After these things the word of the Lord came to Abram in a vision, saying,

“Do not fear, Abram,
I am a shield to you;
Your reward shall be very great.”

Abram said, “O Lord God, what will You give me, since I am childless, and the heir of my house is Eliezer of Damascus?” And Abram said, “Since You have given no offspring to me, one born in my house is my heir.” Then behold, the word of the Lord came to him, saying, “This man will not be your heir; but one who will come forth from your own body, he shall be your heir.” And He took him outside and said, “Now look toward the heavens, and count the stars, if you are able to count them.” And He said to him, “So shall your descendants be.” Then he believed in the Lord; and He reckoned it to him as righteousness.

Hebrews 11:1-3, 8-16

Now faith is the assurance of things hoped for, the conviction of things not seen. For by it the men of old gained approval.

By faith we understand that the worlds were prepared by the word of God, so that what is seen was not made out of things which are visible.

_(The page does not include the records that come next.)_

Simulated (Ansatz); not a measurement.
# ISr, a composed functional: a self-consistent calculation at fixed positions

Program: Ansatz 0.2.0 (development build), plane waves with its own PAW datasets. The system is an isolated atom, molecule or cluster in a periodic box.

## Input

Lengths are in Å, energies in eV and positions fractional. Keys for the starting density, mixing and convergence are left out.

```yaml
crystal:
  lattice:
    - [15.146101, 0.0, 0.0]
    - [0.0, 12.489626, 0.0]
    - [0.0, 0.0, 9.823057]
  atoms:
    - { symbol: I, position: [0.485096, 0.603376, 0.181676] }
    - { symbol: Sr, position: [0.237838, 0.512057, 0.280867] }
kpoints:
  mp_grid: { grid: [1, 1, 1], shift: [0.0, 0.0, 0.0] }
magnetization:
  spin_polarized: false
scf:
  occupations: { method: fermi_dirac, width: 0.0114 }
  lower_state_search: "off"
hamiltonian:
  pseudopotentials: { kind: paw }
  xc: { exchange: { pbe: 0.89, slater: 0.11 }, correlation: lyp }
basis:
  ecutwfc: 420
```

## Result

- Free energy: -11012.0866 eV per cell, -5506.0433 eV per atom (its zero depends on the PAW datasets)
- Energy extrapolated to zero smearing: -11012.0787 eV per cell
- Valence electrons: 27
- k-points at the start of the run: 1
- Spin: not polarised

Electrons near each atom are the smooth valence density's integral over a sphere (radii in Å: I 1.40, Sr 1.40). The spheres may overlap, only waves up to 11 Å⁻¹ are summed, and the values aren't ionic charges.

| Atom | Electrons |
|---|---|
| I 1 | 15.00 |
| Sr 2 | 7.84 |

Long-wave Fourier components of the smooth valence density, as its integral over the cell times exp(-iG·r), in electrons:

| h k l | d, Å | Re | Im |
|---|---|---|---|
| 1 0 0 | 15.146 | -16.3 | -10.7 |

By faith Abraham, when he was called, obeyed by going out to a place which he was to receive for an inheritance; and he went out, not knowing where he was going. By faith he lived as an alien in the land of promise, as in a foreign land, dwelling in tents with Isaac and Jacob, fellow heirs of the same promise; for he was looking for the city which has foundations, whose architect and builder is God. By faith even Sarah herself received ability to conceive, even beyond the proper time of life, since she considered Him faithful who had promised. Therefore there was born even of one man, and him as good as dead at that, as many descendants as the stars of heaven in number, and innumerable as the sand which is by the seashore.

All these died in faith, without receiving the promises, but having seen them and having welcomed them from a distance, and having confessed that they were strangers and exiles on the earth. For those who say such things make it clear that they are seeking a country of their own. And indeed if they had been thinking of that country from which they went out, they would have had opportunity to return. But as it is, they desire a better country, that is, a heavenly one. Therefore God is not ashamed to be called their God; for He has prepared a city for them.